Users: The Reasons IT in School is Different from IT in Business

Many IT professional find the strategies that made them successful in business and industry do not transfer into educational institutions. What used to keep users of IT and their leaders and manager content does not produce the same results. The differences between IT users in other organizations and IT user in school can be summarized in five characteristics:  

  1. Business user tend to be competent in basic skills such as literacy. When building systems for business users, IT professionals can assume the users have some basic digital literacy and can operate a computer, they can read the screen and directions, and interact with the graphical user interfaces to so they can accomplish their tasks. When referring to school-aged learners, it seems inaccurate to suggest they lack these basic competences. I like to use the term “emerging competence” to characterize students. As they become more competent readers and writers, they will become more competent users of IT as well.  
  1. When designing systems for business users, the IT professionals have quite clear requirements and the users will need certain software, hardware, to function and they will need access to the specific data needed for their work, but little else. Even in schools that supply computers to students (even if it is an Internet-only devices such as a Chromebook), the hardware, software, and data needs of students which use specific devices may be very different. This means school IT users require more flexible systems. Flexible systems have the potential to be less reliable, robust, and secure than single-purpose systems.  
  1. In business and industry, users are selected for the role.  Employees selected themselves for the work by applying) and were selected for the position (by being hired). Both of these gateways ensure those who use computers for their work have the necessary skills or the ability to gain them and are motivated to learn and use the systems. If this proves to be not true, there are options for the employer and the employee. If training or other support does not resolve the problems using the computers, they can be removed from the position. This is generally not an option for students. Attendance is compulsory and schools are obligated to provide education to all students. For these reasons, IT professionals in schools must accommodate to a wide range of users and denying access to some users may violate those individual’s right to an education.  
  1. Most employees in business have very specific, limited, and well-known IT and data needs. These are associated with the job they perform. This makes it easy for IT to deploy reliable, robust, and secure systems. Compared to this function-driven need, the IT in schools must be sufficiently flexible to allow interest-driven uses. With the increasing installation of Internet-only devices (Chromebooks) in schools, the need to installation and manage applications has been reduced.  
  1. A final fundamental difference is the relative stability of business users compared to school users. As curriculum changes, the IT needs are likely to change. In addition, users’ skills change over time in a periodic way. The students who struggle to use keyboards early in the school year, become more facile as they gain experience. When the next school year begins, those students are replaced with others who lack the experience.   

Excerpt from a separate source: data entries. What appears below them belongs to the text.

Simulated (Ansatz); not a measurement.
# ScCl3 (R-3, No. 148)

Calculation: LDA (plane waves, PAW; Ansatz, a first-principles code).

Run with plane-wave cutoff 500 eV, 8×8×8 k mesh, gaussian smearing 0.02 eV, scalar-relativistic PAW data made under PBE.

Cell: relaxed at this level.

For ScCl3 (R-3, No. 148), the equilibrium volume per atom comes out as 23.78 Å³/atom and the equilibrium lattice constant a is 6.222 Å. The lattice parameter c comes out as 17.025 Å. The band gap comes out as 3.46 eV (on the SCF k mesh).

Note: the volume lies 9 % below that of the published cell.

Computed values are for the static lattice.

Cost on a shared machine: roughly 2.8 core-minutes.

It is an unfortunate reality that many IT leaders in schools are quick to blame users or dismiss their complaints. It is and equally unfortunate reality that school leaders often observe the difficulties between IT professionals and educational professions, but they fail to address it.

We have strategies for bridging those gaps. We can gather data to support the reality of the difficulties and that suggests actions to address them. Until school and technology leaders recognize and get help to resolve these difficulties, the money paid for technology and the professionals who “manage it is wasted.